Ole Johnny is 38 now and still doing his fast-stepping number. Take last December when, after five seasons of coaching Iowa State out of a bad case of the defeats, he took the Cyclones to the Liberty Bowl in Memphis, lost a 31-30 thriller to Georgia Tech, then hotfooted it east a few short hours later to begin another revival program at Pittsburgh, assuring everyone within hog-calling distance that he "would do anything that it takes to bring winning football back to Pitt."
The reason for Majors' sprint was that he well knew that in order to win he would need a TD—Tony Drew Dorsett, to be exact. Dorsett, an All-America tailback at Hopewell High School in Aliquippa, Pa., was the state's most sought-after natural resource since the discovery of bituminous coal, and less than 24 hours after he flashed into Pittsburgh, Johnny Lightning went mining.

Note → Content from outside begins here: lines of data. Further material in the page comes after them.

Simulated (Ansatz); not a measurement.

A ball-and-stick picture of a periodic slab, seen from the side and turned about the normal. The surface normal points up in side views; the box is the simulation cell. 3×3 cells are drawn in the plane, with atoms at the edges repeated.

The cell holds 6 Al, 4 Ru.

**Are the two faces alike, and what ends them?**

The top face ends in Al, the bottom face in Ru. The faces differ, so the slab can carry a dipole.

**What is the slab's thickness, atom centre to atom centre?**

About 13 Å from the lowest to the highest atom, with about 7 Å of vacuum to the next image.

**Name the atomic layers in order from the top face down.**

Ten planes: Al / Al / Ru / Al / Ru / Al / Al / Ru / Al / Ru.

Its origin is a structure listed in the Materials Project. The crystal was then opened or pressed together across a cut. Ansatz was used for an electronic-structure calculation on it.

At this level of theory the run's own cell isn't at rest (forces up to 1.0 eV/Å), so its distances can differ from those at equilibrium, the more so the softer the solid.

The new Pitt coach cornered Dorsett and teammate Ed Wilamowski at the dining room table in the home of Hopewell High Coach Butch Ross. Over Christmas cookies and cider, Majors, a kind of backwoods Norman Vincent Peale on the recruiting trail, delivered a two-hour sermon that in essence went something like this: "You boys come to Pitt and you'll have the opportunity to be part of something new. You'll have a chance to be different, to be unique. You can play early. You can play before your home folks. You can play good ole exciting, wide-open, cow-pasture football. And, I guarantee it, you'll play with pride and enthusiasm. Yes, sir, you'll have a calling. You're not going to learn how to lose. You're going to learn how to...win!"
Recalls Ross: "I don't know what Tony and Ed were thinking but I do know that my wife was ready to sign up with Pitt right on the spot."
Nobody knew what Dorsett was thinking. He is so quiet that his full sentence is another's oration. Also, he was being gang-tackled by recruiters from 68 colleges and, he says, "going to all those big campuses and hearing the usual rap was getting tiring." Woody Hayes came around twice on behalf of Ohio State. Joe Paterno put in a pair of appearances, spiriting him off to a distant motel room on one occasion where, as Tony recalls it, he was all but promised the Heisman Trophy if he went to Penn State.
In the end, though, both Dorsett and Wilamowski, a strapping defensive end, signed with Pitt. Tony remains vague as to exactly why he became a disciple of Johnny Majors' Traveling Revival Show, except to say that the playing-before-the-home-folks line got to him a little bit. That and the fact that Majors came to see him 10 times while Jackie Sherrill, the new assistant head coach at Pitt, staged one of the most intensive one-man recruiting drives in history by visiting Dorsett three times a week for six months.
The clincher, however, just might have had something to do with the fact that for Dorsett the worst part of having to talk to all those recruiters at school was that "I was always missing lunch." Knowing that, Sherrill brought his 70-year-old mother in from Biloxi, Miss. to hand deliver a freshly baked rhubarb pie to the Dorsett home. "That pie was gooood," says Tony in a rare show of exuberance. "I had to fight my mother for the last piece. I'd like to get some more of that pie."
Was the payoff worth the pitch? As of last week, after a pussycat 1-10 record last season that was the worst in the team's 83-year history, the Panthers were 4-2-1 and growling. There are several reasons for this surprising turnabout, but the most important is little ole T.D. himself. "We knew he was good," says Majors, "but we had no idea he'd do so well so soon." Hurdling, whirling and just plain whooshing out of Pitt's pro I and slot I formations, Dorsett has run for 100 or more yards in six of Pitt's first seven games to rank among the nation's top six rushers for most of the season. In the rain against Northwestern he not only reeled off a game-busting 79-yard scoring run but ended the afternoon with a total of 265 yards rushing, the highest mark ever for a college freshman.
Harry Jones, coach of Pitt's offensive backs, was more impressed with another T.D. performance. "We were on West Virginia's 12-yard line when Tony took the ball on a sprint draw and there was this linebacker standing square in the hole. Tony put a move on him and the guy was grabbing air. Then up comes the safety for a clean shot on the two-yard line, and Tony showed him a little hip and the guy fell down he was so faked out. I swear that Tony went into the end zone without anyone even grazing him."